Session 7b: Choosing and Chasing a New View
3rd Global Conference
Tuesday 14th July 2009 – Thursday 16th July 2009
Mansfield College, Oxford
On Visual Kinderculture: Taiwanese, Japanese and Spanish Children Depicting Their Leisure Habits
Estefanía Sanz and Pablo Romero
Universidad Autónoma de Madrid, Madrid, Spain
During 2008 our research’s team (from Spain, Taiwan and Japan) has been doing the first stage of a project entitled ‘Culture and identity in children’s drawings’. We have gathered and analysed pictures made by students (around 400) aged ranging from 10 to 15 years old, in Spain, Japan and Taiwan. In order to do a graphic poll (common in the three countries) we asked for pictures about four different topics. Two of the topics were focused on cultural issues implicit in drawings (self-portrait, stereotypes concerning to their own culture, leisure, issues of global culture…). In other hand, the other two topics were focused on formal issues (composition, procedures, relationship between text and image).
In our paper we will talk about the analysis of the drawings related to the topic “Me, in my favourite place, doing my favourite hobby”. The analysis methodology displayed was varied: visual content analysis, discourse analysis, visual anthropology, conclusion’s triangulation (researchers and experts).
We expected to find similarities -engaged with the presence of subjects from the global kinderculture- and differences- concerning with gender, age and local cultural patterns-. Some of these expected similarities have been confirmed: i.e. coincidence in leisure’s consuming (preference for malls, videogames and fiction characters coming from mass media). Nevertheless, we have found unexpected categories, repeated in different cultural environments and different ages (i.e. “sleeping in my room”).
We do believe that our research contribute strongly to the Visual Literacies field since we are researching about images using visual methodologies and we refer our conclusions to a wide context of visual culture.
The Gaza War as reflected Visually in Israeli Daily Journals
Rachel Shalita
Education Department – “Hamidrasha” – Art Teaches College – The Academic College – Beit-Berl, Israel
Severe military restrictions during the war, prevented Israeli photojournalists as well as foreigners, to approach the “battle field” in Gaza, and obliged them to take pictures from a very long distance. Of course there were no such restrictions on taking pictures on the Israeli side – the Israeli towns bombed with Hamas measles.
In my presentation I would like to explore the front pages of five daily journals in three points in time: the first day of the war, the entrance of earth forces into Gaza and the first days of the Cease-fire.
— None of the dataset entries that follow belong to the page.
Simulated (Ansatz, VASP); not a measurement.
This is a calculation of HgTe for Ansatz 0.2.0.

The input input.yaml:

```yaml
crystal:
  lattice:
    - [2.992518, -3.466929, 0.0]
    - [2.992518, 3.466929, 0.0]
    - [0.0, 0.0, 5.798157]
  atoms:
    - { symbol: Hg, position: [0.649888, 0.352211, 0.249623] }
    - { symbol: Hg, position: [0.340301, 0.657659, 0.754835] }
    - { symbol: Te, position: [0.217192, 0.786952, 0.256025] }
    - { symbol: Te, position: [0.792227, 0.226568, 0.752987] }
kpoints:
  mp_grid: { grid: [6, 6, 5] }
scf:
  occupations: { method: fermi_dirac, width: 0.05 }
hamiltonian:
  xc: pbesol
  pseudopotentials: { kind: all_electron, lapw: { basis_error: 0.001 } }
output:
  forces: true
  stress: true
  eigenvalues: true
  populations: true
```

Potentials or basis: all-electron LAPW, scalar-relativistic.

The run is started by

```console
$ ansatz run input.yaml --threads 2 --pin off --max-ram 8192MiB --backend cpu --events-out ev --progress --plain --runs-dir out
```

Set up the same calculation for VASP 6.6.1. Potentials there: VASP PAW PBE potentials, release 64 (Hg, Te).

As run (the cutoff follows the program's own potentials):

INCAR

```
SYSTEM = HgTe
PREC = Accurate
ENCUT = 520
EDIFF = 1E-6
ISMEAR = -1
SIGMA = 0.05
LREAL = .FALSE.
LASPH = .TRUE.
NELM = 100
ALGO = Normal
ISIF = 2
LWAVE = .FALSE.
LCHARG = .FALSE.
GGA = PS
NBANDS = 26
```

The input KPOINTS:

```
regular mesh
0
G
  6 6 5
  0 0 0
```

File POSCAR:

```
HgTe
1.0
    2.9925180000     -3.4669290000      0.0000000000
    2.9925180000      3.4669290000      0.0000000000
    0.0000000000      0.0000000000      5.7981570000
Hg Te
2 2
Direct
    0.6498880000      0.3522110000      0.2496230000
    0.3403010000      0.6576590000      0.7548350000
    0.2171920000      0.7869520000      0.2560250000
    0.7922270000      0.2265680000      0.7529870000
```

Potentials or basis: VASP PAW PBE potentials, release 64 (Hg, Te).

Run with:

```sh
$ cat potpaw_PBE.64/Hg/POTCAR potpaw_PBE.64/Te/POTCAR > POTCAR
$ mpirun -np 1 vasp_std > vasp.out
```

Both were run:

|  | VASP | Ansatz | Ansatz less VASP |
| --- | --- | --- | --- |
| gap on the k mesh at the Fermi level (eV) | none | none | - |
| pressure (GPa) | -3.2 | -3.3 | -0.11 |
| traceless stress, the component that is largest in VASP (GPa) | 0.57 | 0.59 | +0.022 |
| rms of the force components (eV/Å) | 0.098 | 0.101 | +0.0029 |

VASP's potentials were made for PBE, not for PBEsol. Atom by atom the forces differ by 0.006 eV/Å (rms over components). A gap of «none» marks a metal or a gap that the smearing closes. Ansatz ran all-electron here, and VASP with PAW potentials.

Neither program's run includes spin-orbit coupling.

Different visual aspects will be examined – the chosen front pictures as well as the use of colored backgrounds, fonts, visual design of the entire front page, and analysis of the main headlines.
The journals’ front pages will be studied not only in order to discover the ways in which the differences of political attitudes are reflected visually, but also in order to examine in what visual means the shift in the public opinion within Israeli people that developed during the war, is visually manifested.
Gender and Visual Literacy: Women’s /Media Watch Group/ (MEDIZ) in Turkey
Emek Çaylı Rahte
Faculty of Communication, Hacettepe University, Ankara, Turkey
Feminist criticism is able to foster a greater understanding of sexist and discriminating discourse and images of the media. The normalization, naturalizing and reframing effects of ideology within media texts have been subject to numerous academic studies. These studies also provide recognition of how women are victimized and exploited in the context of visual images and reveal the ideological meanings of visual communication generally. As an important component of media literacy, visual literacy requires a close reading of media texts, recognition of the relation between image-making and gender. Media activists have a crucial role to provide an understanding of visual literacy. A media activist group called “Media Watch”, founded by Ann Simonton in Santa Cruz, California, is an example to challenge the biased images and abusive stereotypes in media. Beginning in 1984, Media Watch, in its own words, distributes educational videos, media literacy information and newsletters to help create more informed consumers of the mass media. In Turkey a group of women, women organizations and institutions have combined to compose a similar activist group called Media Watch Group (MEDİZ). Their main objective is “to give an end to the gender inequalities and violation of women’s human rights in the media”. Generally, image interpretation and critical analysis of women images in the media is one of the major goals of “media watch groups.” This paper will focus on women’s media activism groups and compare the two activist groups, MEDIZ in Turkey and Media Watch in USA. In this way the efforts for visual literacy skills related to the gender issues in Turkey will be evaluated. Also interviews with the founders of MEDIZ will be made to reveal media activists’ contribution for visually literate media consumers.